New research by Lawrence Livermore National Laboratory scientists reveals that human activities are undeniably altering the thermal structure of Earth’s atmosphere. By expanding climate “fingerprinting” to the mid-to upper stratosphere, the team has improved the detection of human effects on the climate by a factor of five. The distinct patterns of CO2-driven temperature changes in these areas underscore the impossibility of natural causes explaining these shifts.
New research shows that it is now virtually impossible for natural causes to explain satellite-measured changes in the thermal structure of Earth’s atmosphere.
The analysis conducted by Lawrence Livermore National Laboratory (LLNL) scientists and colleagues for the first time demonstrates that extending “fingerprinting” techniques — used to identify the human effects on climate — to the mid-to upper stratosphere (25-50 kilometers above Earth’s surface) improves the detection of human effects on climate by a factor of five.
“Including the mid- to upper stratosphere in vertical fingerprinting yields clear evidence of human effects on the thermal structure of Earth’s atmosphere,” said Stephen Po-Chedley, LLNL climate scientist and co-author of a paper appearing in the Proceedings of the National Academy of Sciences.
Differences between tropospheric (lower layer of the atmosphere) and lower stratospheric temperature trends have long been recognized as a “fingerprint” of human effects on climate. This fingerprint, however, neglected information from the mid- to upper stratosphere, according to co-author Karl Taylor, also at LLNL.

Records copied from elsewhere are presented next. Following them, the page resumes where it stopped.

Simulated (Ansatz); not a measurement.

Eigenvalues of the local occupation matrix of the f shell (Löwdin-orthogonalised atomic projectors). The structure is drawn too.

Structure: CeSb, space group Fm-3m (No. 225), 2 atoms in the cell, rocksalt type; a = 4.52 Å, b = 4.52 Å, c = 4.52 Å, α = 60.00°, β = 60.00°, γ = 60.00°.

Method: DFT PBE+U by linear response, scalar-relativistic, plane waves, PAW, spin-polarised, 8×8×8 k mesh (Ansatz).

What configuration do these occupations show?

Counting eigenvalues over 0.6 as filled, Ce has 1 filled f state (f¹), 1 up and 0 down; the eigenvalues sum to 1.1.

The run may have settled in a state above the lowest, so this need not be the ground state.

“Extending fingerprinting to the upper stratosphere and comparing improved climate model results with observed temperature measurements, now covering 37 years, means that it is now virtually impossible for natural causes to explain satellite-measured trends in the full structure of Earth’s atmosphere,” Taylor said.
Noise in the troposphere can include day-to-day weather, interannual variability arising from El Niños and La Niñas and longer-term natural fluctuations in climate. In the upper stratosphere, the noise of variability is smaller, and the human-caused climate change signal is larger, so the signal can be much more easily distinguished.
Detectability occurs because of the distinctive pattern and magnitude of stratospheric temperature change due to CO2 emissions. The human-induced stratospheric cooling is large and grows with altitude. In contrast, natural variations in stratospheric temperature are smaller and yield a different pattern of cooling.
In simulations performed with a simple radiative convective climate model in 1967, Syukuro Manabe and Richard Wetherald quantified the temperature effects of CO2. Their research yielded warming of the troposphere and cooling of the stratosphere, with cooling predicted to amplify with greater height above the tropopause. The vertical profile of temperature predicted by Manabe and Wetherald was subsequently confirmed by more complex models and observations.
But early pattern-based studies seeking to discern a human fingerprint in weather balloon and satellite atmospheric temperature data neglected the mid- to upper stratosphere, where the temperature signal of CO2 increase is expected to be considerably larger than in the troposphere or the lower stratosphere.
“In searching for a human CO2 signal, the mid- to upper stratosphere layer has the additional advantage that it is less affected than lower atmospheric layers by particulate pollution and by human-caused changes in stratospheric ozone,” Po-Chedley said.
The new work expands on earlier fingerprint studies that relied solely on Microwave Sounding Unit (MSU) data for estimating latitude-height profiles of atmospheric temperature change. In the new study, the team compared the atmospheric temperature trends seen in improved satellite data sets to those obtained in newer model simulations of the historical period. The simulations provided estimates of the expected “signal” due to human influence on the climate.
The team also used an ensemble of pre-industrial control runs with no year-to-year changes in human or natural external factors. The control runs provide multi-model estimates of the “noise” resulting from natural internal variations in climate. The satellite-observed changes in atmospheric temperature were consistent with the human-caused changes and produced a large signal-to-noise ratio.
Reference: “Exceptional stratospheric contribution to human fingerprints on atmospheric temperature” by Benjamin D. Santer, Stephen Po-Chedley, Lilong Zhao, Cheng-Zhi Zou, Qiang Fu, Susan Solomon, David W. J. Thompson, Carl Mears and Karl E. Taylor, 8 May 2023, Proceedings of the National Academy of Sciences.
DOI: 10.1073/pnas.2300758120
Co-authors on the paper also included researchers from the University of California, Los Angeles (UCLA), Nanjing University, the National Oceanic and Atmospheric Administration (NOAA), University of Washington, Massachusetts Institute of Technology (MIT), Colorado State University, University of East Anglia, and Remote Sensing Systems.
The LLNL portion of the work is funded by the Department of Energy, Office of Science, Regional and Global Model Analysis Program. The paper was led by former LLNL scientist Ben Santer, who is now at the Woods Hole Oceanographic Institution and UCLA.